Time will tell if the heckling and animosity will get worse during this shortened 60-game season as the Astros make the rounds to foreign fields, in front of crowds who feel much was stolen from them by a team that went, well, just a little too far in its strategy to get ahead. Maybe way too far.

Which is where this gets weird.

Remember, much of baseball is guessing, deceiving, fooling, tricking, outsmarting, etc. Call it near-cheating.

Consider that one of the most important statistical categories is stealing.

When a pitcher strikes out a batter at a critical moment, he often will acknowledge — proudly — that he totally fooled the hitter.

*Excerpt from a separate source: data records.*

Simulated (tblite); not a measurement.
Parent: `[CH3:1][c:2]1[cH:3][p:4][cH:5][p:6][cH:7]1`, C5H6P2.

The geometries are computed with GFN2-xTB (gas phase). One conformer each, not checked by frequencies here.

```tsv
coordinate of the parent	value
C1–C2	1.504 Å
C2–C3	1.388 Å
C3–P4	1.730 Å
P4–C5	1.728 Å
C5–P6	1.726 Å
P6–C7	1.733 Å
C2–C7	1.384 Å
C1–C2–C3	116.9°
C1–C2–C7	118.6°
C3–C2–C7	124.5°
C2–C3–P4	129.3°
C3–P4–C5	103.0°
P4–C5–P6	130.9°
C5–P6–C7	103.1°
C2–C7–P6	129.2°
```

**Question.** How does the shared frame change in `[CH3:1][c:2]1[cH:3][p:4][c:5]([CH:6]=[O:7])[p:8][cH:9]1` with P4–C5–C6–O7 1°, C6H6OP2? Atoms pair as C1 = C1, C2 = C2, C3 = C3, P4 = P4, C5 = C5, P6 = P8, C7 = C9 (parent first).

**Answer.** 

Crafty, valued catchers falsely ‘‘frame’’ pitches to lure umpires into calling a ball a strike. Infielders trick baserunners by pretending to have the ball by smacking their gloves or faking as if a throw is coming in. The old “hidden ball’’ stunt is considered brilliant, if you can pull it off.

Infield coaches and center fielders and baserunners always are trying to steal the signs between the pitcher and catcher, or decipher when a hit-and-run or suicide squeeze or other key play might be called by a bench coach or manager.

In truth, sign-stealing of the sort the Astros displayed is only illegal because of the technology used — an outfield camera and a monitor near the dugout, in this case.

Do it the ‘‘old-fashioned way,’’ whatever that might be discerned to be — Are binoculars high-tech? An Apple Watch? Really strong glasses? Hearing aids? — and it’s just part of the game.

But fans and opposing players are rightly outraged by this matter, even if the sins of the Astros are only a matter of degree and not category.

Think about it. With new, clearer imagery for all cameras just part of our ceaseless techno advancement, and teams now able to challenge calls — thus mandating the need for managers to review video replay and camera angles in real time during games — the vagueness of sign-stealing is the odd part that means, well, OK, just don’t go too far.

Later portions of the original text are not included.